Sunday, August 11, 2013

Coming Soon

       Hello everyone! How have all of your summers been? I hope they were as fun-filled and relaxing as mine. This has been my second summer without Anthony and I must say it wasn't quite as sad as the first. Of course I missed Anthony during the good beach days and early morning bike rides, the nights at home and the good times with friends. Despite the moments of loneliness I felt hopeful. I'm here today because I have wonderful news to share with all of you. That does, however, depend on your definition of wonderful news.

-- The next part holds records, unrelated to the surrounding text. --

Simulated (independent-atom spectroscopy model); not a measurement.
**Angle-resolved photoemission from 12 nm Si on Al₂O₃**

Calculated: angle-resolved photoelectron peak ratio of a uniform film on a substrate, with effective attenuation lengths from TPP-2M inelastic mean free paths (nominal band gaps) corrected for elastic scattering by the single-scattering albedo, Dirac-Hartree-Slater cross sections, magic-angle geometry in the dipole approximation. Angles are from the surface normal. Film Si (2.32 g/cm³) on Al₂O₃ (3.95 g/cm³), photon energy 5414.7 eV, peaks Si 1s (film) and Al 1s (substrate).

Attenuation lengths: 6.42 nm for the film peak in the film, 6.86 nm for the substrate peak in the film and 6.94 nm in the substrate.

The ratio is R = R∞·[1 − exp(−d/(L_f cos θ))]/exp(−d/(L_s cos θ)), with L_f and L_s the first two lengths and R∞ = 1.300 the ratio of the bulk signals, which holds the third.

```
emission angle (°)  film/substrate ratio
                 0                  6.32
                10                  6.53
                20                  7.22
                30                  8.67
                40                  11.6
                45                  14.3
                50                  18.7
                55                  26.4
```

       Anthony has been underway a total of three times so far. Two one-week trips and one two-week trip. This coming Monday my sailor will be underway for three weeks. He enjoys the mechanics of his job and working with the machines, however he has still not become acclimated to Navy life. He refuses to talk with me about his short trips to sea. He always says he doesn't want to talk about it. It makes me rather nervous to think about what could be so bad. I don't pry, though. I just give a reluctant, alright, and move along in conversation. One good thing is that Anthony has been seeing a counselor. He actually enjoys it and says it has been helping him. What a relief! I can only play psychiatrist for so long. Maybe if it was my major. One big stumbling block for a short time was the heart-wrenching "I have something to tell you" line. Yes, while my sailor was out at sea, he met a someone. A midshipman. A girl who's name I shall not mention. Just thinking about it makes my skin crawl. He says nothing happened with them but he was completely infatuated for the short time they were together. He is also withholding some information until he returns home. That makes me extra nervous. If "nothing happened" then what could he have to say that he will only say in person? Ugh, I feel nauseous. Aside from this, during the time I have been absent things were pretty mellow. My sailor was busy doing his Navy thing the way only Anthony could do it, and I was busy working, worrying about him, and taking vacations. It was a good summer if I do say so myself.
      I do still hold my breath every underway until he gets back. I'm very afraid for his safety and mental health. It's a tough job I've have had for the past 14 months, and for you, my dear readers, I can only wonder what journeys your sailors will be on. I can only hope that every sailor will return home safe and sound. I have been amazed at the communities I've come across while being a Navy girlfriend. All of you good people coming together to support each other is such a heart warming thing. I'm grateful for the support I have received on my own journey.
       I feel happy, excited, and still anxious. Anthony will return the end of August, and by the beginning of September you will all know why my heart sings with joy. It is slightly bittersweet, but is it just want this girl and her sailor needs! See you all then!